WASHINGTON — Is justice for sale? There is a strong relationship between campaign contributions and decisions by state Supreme Court judges in states that elect those judges, a recent study finds.
Although they caution that their sample is small, political scientists Chris Bonneau of the University of Pittsburgh and Damon Cann of Utah State University concluded that campaign contributions appear to affect the outcome of cases in states where judges are elected in partisan contests — Michigan and Texas in the study — but not where they are elected on a nonpartisan ballot — Nevada.
The “take-home point” of the study, Cann said, is not that competitive elections per se should be eliminated because of these contributions. But, he said, “We do need to spend time thinking about the format of the election in order to minimize the possibility of improper activities, whether consciously or unconsciously, between judges and campaign contributors, whether from parties or attorneys.”

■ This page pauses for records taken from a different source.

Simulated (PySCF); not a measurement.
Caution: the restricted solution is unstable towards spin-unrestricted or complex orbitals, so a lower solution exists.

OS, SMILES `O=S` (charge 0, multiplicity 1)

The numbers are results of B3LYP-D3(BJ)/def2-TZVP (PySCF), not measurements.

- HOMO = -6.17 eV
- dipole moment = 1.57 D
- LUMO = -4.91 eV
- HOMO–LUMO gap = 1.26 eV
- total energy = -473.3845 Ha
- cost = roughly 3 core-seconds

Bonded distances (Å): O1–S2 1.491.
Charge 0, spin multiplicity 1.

The study analyzed the relationship between attorney campaign contributions and voting outcomes in the three state courts of last resort during their 2005 terms. The three states — Nevada, Michigan and Texas — have the advantage of being diverse on a number of critical dimensions, including region, the size of the court, the length of the term of office and the method of selecting and retaining judges (partisan versus nonpartisan), according to the authors.
Attorneys are one of the largest groups of contributors, accounting for 21% of the contributions to candidates in 2005-2006, the authors said. This was second only to the contributions made by businesses.
The authors acknowledge there are many factors that determine a judge’s vote: the facts of the case and ideology, to name two. But do campaign contributions influence judges, after these (and other relevant) variables are controlled?
“We control for the ideology of the judge in terms of his or her propensity to make a liberal versus conservative decision in the case at hand and find that contributions have an effect,” said Cann. “We also used a kind of more sophisticated statistical procedure sorting out whether liberal attorneys just give to liberal judges to affect the composition of the court so they don’t need a quid quo pro.”
Dollars were more likely to cause the decision than the ideological propensity of the judge, he added. “Dollars made a difference, whether a liberal was contributing to a liberal or a liberal [was] contributing to a conservative.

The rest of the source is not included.